It is so hard going through these holidays without our babies. Our daughter died on Good Friday last year, so I found Easter to be incredibly difficult this year. Last Easter Sunday had to go pick her burial spot (and with my luck that day happened to be my birthday as well...) It was all so cruel. As soon as I noticed the Easter stuff out in stores, I felt sick to my stomach.
Thinking about you and Sami. It's wonderful that your husband is so open with his emotions and that you two can lean on eachother. Oh and yes, my two year old won't wear anything but her rubber boots too!

Holly said...

I think that's really nice that you took Sami with you. :) I wish she could've been here in person to celebrate Easter with you.

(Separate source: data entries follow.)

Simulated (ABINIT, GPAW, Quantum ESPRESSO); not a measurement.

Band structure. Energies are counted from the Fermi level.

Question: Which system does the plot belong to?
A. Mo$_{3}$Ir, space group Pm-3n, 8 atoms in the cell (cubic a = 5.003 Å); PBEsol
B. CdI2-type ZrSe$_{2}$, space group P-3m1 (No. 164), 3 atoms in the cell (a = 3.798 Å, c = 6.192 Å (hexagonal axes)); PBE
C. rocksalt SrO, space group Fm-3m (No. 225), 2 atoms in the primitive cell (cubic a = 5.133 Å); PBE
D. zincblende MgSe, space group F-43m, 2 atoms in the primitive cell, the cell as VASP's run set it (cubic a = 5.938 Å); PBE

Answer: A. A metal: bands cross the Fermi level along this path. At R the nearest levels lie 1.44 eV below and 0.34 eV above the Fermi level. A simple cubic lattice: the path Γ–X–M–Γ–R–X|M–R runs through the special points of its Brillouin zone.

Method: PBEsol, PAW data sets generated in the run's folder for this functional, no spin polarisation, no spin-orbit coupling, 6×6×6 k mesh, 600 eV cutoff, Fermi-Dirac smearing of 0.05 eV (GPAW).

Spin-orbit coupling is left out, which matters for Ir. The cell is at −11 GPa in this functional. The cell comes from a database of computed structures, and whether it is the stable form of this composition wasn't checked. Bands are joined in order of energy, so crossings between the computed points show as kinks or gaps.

Julian looks cute in his green shoes!!

Once A Mother said...

what a beautiful set of photos. I think the teddy bear for her ashes is such a wonderful thing to have. I wish sometimes I had something like that to hold close. I know what you mean, sometimes we need to see things (like the blood) to make sure this isn't all some dream. as always, thinking of you xx

Anonymous said...

Its beautiful that you brought Sami with you. She is always going to be with you. You can't just get over her passing...you are right...unless you have lost a child, you just don't get it. *huge hugs*

Wodzisz Family said...

I am so glad Sami got to spend Easter with all of you. What a wonderful way to spend time with her. Julian is great and I love his Cars basket. I don't think time can possibly heal what you have gone through...only being with them in heaven will fully heal your pain. Love you, Paula

Unknown said...

I think the teddy bear carrying Sami's ashes is so beautiful. I'm glad you had a great Easter. I agree those that say time heals all wounds have never had the experience of losing a child. I think people just don't know what to say but want to say something so they just say what they feel is the right thing and it turns out its not. Thank you for sharing your Easter story with all of us. I don't think looking for blood was weird, if it is then I'm weird with you as I have not washed the receiving blanket that has some of Lilly's blood on it. So we can be "weird" together. As always your family is in my thoughts and prayers.

love
elena

With Out My Punkin said...

You have a beautiful family, I am glad that Sami was able to be with you. Love the green boots!
((Hugs)) Thinking of you!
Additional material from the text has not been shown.